Showing posts with label journal. Show all posts
Showing posts with label journal. Show all posts

Wednesday, 11 April 2012

Artist's Book or Journal?

Don't you just love having friends who are 'on the same page' as you.  Friends with whom you can discuss your work, dilemmas with your work or ideas that are slowly unravelling.  I have such friends in Fiona Dempster and Barry Smith who very often say EXACTLY the right thing to me when I most need it.

I had been planning to make this book into an artist's book but realised that I didn't really want to invest an inordinate amount of time into bringing it to completion.  Barry (or was it Fiona) suggested that some books really beg for partnership in their creation.  I have made the book and put in a certain amount of content - certainly enough for someone to be inspired enough to take it to the next level with writing or imagery.  Someone else will the book from being a unique journal, to a completed art piece.

The concept of partnership in creation is a delightful one - and one I hadn't really considered.  I have made many unique journals, most of them quite large, all incorporating beautiful French or Italian papers and usually embossed, often boxed, sometimes leather bound and strapped.  I have been thinking about what Barry and Fiona said about a work you have made taking on another life and am intrigued to know, or see, what those journals that I have sold, now look like - what have their owners added to them.


















Saturday, 24 March 2012

woodbooks .........

I have been having fun down in the studio.

Years of experience in making both artists books and journals and this is the first time I have made a woodbook.   While frivoling in a local wood shop I came across two delicious pieces of Conkerberry wood   - gorgeous for book covers. Moreover, the pieces were shape perfect, narrow and elongated - 7cm x 58cm.  The narrow rectangle and the square are my favourites.

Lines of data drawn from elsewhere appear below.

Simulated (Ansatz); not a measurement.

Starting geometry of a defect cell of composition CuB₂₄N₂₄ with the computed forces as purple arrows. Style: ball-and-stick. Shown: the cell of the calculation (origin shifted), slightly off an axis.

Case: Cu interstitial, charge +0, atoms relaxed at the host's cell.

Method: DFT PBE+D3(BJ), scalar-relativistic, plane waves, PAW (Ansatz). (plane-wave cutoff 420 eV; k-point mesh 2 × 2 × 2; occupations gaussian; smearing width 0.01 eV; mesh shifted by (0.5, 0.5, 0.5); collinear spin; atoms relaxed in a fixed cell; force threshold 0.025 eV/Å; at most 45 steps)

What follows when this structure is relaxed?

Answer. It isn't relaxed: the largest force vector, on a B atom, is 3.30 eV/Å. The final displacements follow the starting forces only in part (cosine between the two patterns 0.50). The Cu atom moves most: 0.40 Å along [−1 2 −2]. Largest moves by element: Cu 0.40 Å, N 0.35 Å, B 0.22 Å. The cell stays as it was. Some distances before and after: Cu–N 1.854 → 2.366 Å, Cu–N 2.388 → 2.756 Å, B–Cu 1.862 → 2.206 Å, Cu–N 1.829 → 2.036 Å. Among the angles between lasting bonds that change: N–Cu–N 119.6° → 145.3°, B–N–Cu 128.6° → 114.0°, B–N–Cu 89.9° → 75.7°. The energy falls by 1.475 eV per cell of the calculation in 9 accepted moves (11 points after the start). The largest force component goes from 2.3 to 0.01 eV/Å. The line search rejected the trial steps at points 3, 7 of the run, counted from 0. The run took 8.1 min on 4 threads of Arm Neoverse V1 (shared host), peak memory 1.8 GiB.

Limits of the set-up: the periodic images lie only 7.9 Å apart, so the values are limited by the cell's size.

I am not at all sure about the archival integrity of the wood but I have combined it with creamy Hannamuhle torn paper and grey linen thread which suit the wood colours.  Some of the pages have been embossed with a knotty design and now that it is complete, I think it looks interesting.

I love the rich orange in the Conkerberry (Carissa lancelot) wood - apparently quite unusual in Australian timbers.  It grows in small patches in North West Queensland and in the Northern Territory where it is protected. The holes in the wood make it quite difficult to work but I think they add something  beautiful to the timber pieces.